Well, I made my first big mistake that very night. I was sitting on the sofa, and my baby son was lying on my lap. He didn’t cry, he just drifted in and out of sleep, gazing up at me when his eyes were open. I was completely besotted. So besotted that I sat there all night. I had completely failed to grasp the first rule of parenting: grab every second of sleep that you can.
The second night found the three of us driving through deserted streets, searching for an out-of-hours chemist which stocked nipple guards. Put it this way: I totally forgot to use those pain-management breathing exercises when I was giving birth, but they certainly came in handy while I was breastfeeding.
During an attack of mastitis a few days later, I reflected on just how wrong I had been to think that a baby wouldn’t change my life too much. Two short weeks previously I had been in a bar, sipping a sneaky white wine spritzer with my non pregnant girlfriends and bemoaning the fact that my baby was overdue, now I was shivering under a large pile of duvets with nothing but the pungent aroma of a gently thawing savoy cabbage leaf to revive me.
I know I was the dunce of the ante-natal class, but could anything have prepared me for the sea-change that is first-time parenthood? I have a sneaking suspicion that people probably did try to tell me what hard work it would be, but that I didn’t really hear or understand them.

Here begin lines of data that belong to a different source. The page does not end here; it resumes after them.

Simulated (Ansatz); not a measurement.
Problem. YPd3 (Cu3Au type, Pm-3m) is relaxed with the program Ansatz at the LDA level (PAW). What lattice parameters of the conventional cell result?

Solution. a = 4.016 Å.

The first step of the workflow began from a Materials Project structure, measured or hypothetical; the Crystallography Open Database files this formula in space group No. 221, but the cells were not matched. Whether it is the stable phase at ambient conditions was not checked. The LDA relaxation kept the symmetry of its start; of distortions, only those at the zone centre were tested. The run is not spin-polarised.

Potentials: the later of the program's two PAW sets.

I got my first glimpse of the other side of this when my bar-going, child free girlfriends came round for dinner a couple of months later (it was a good couple of months before I was in a fit state to see anyone). I spent some considerable time ranting about how exhausted I was, and the relentless demands of motherhood. When I had finally finished, one of my clever, normally caring and empathetic, friends said ‘Well, I suppose I wouldn’t mind the sleep thing so much if I didn’t have to get up and go to work’. I had just explained that this baby lark was way harder than any job I had ever done, she, clearly, had either not listened, or not believed me.
Another friend who went back to work part time after the birth of her daughter told me that, as she was leaving the office, her colleagues would tell her to enjoy her days off – but as far as she was concerned the days at work were her days off.
I’d love to report that I soon got the hang of it and spent my days baking bread with a baby on one hip whilst simultaneously editing a national newspaper and writing a Booker Prize winning novel. Sadly this was not the case. My darling son was never what you might describe as a sleeper. Eighteen months on, and we had (we never went out) invited friends round for dinner. Half way through the evening, a search party had to be sent out for me – I was discovered, asleep with my baby son, in his cot. The cot was not large and I am not small – I was kind of wedged in. The embarrassment was acute.
The thing is, though, life did eventually return to some degree of normality. That baby son of mine has just started school, and, now he’s spending most of his day with other people, I really miss him. And those brain-fuddled hazy days of inept parenting and cabbage leaves? Hard though they were, I wouldn’t have skipped them for the world.